Why is Wall Street So Bearish Banks?

Big banks had a blockbuster 2023 despite a few failures

Yahoo! Finance recently wrote about J.P. Morgan Chase & Co (JPM) and the article illustrates what has become a common and extremely shoddy Wall Street argument for being bearish banks.

Let's be crystal clear, I always try not to fight the tape. It looks like The Street is going to hold hands and pretend like it's a bad environment for banks. I'll go through why that's BS at the end of this post. 

Let's first talk about why I think JPM, in particular, is doing this.

Jamie Dimon, CEO of JPM, complained all last year about how bad the markets were and how terrible the world of banking was. 

Meanwhile, he:

1) Bought a bank, which he's not supposed to be allowed to do.

2) Did it by zeroing out the shareholders and buying only the assets at a ridiculous discount.

3) Reported great quarters all of 2023 and JPM will close the year with the strongest earnings of all time.

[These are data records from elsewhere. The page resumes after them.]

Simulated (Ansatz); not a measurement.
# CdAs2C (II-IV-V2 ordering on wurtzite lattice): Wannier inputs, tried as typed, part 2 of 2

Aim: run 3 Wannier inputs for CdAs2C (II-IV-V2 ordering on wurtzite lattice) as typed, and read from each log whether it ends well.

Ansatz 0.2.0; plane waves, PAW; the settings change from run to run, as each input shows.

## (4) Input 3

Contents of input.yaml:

I have said since JPM first announced the acquisition of First Republic Bank (FRB) that there is no way that FRB was only $1B in accretion if Silicon Valley Bank (SIVB) was $10B in accretion. Further, it was extremely strategic and done at a hugely positive value to the bank.

Hence, Dimon has to sell to the world that the bank failures in 2023 didn't result in the biggest payday ever and solidification of JPM as the ultimate winner, to avoid undue scrutiny.

To remind everyone of what I said last year:

FRB shareholders got zero and JPM not only took $1B in immediate gains, they've taken that every quarter since and the Yahoo! Finance article signals they will do it again!

That FRB shareholders haven't sued at this point is actually amazing. But it’s possible they would lose in court given it was done during a bank emergency.

Here are the arguments Wall Street is presenting and why they are shoddy at best. The article describes 3 things:

1) Rate decreases hurt banking: That's a first! Since when does lowering rates, steepening the curve, and stimulating greater duration activity hurt banks? I mean, if that isn't an example of “Let's-just-make-sh*t-up and try to sell it to the common folk!”, I don’t know what is. The fact is you can't know what the curve will do because the market establishes the shape. Also, it's not about the absolute rate, it's about the spread and what you can charge. Right now, they are charging a lot because they don't want to lend. So, if you then lower rates, you increase that spread in an environment where only a small number of banks have the balance sheet to lend. Meaning... You can charge the same, but with a bigger spread!

2) All of the gains from acquiring FRB have been realized in 2023. We'll know if that's true after earnings are reported. My guess is even if they take the rest of the gain, there is still some accounting-related accretion, merger savings, and longer-term strategic benefits. First Citizen’s Bank (FCNCA) believes the accretion on SIVB is close to $10B (whose balance sheet was worse than FRB) and JPM isn't anywhere near having taken that yet.

3) FDIC charges. Possibly. We'll find out. But a quick look at last year's gains and all of us can safely say, Mr. Dimon, you're good for it.  

What did the article ignore?

1) The steepening of the yield curve. We've thus far been working with an inverted one, which is very hard to monetize.

2) Balance sheet improvements. FRB had a liquidity problem not a bad credit problem. 

3) Liquidity in capital markets. Banking and debt capital markets is a huge profit center. Last year was a truly dismal environment for it. Turns out that lowering/stabilizing rates helps this environment.

The crazy thing is the article also ignores the things that do hurt JPM that won’t affect other banks:

1) JPM cannot buy any other failing banks at a discount. Given its size, they won't likely be allowed to do so again. 

2) It's all about keeping deposits. JPM never truly increased what they pay for deposits and have signaled they might lose a small amount as the banks stabilize. 

Meanwhile, other big banks seeking growth will also benefit next year as rates decline and may also be able to look to acquisition.

Finally:

1) The banking crisis hurt smaller banks more than large banks, creating a buyer's market.

2) Lower rates benefit held-to-maturity which has been a major reason the banks have not been able to lend as much as before.

3) A lower rate environment makes it easier and safer for banks to lend and borrow. If consumer credit holds up, then larger banks can take advantage of increased liquidity to buy smaller distressed banks.

4) Since buying banks is simply buying the assets, you could mark all those “bad” assets down based on the discounted acquisition price, while for the most part, the underlying assets are still sound credit risks and will not default.  

I don't have large banking exposure right now but I will be watching to see how this progresses. I currently have a position in SOFI, and will discuss why in a future post. 

However, before I consider new positions in the banking industry, I'd like to understand why a one-sided, highly uncertain argument is dominating Wall Street and the financial media.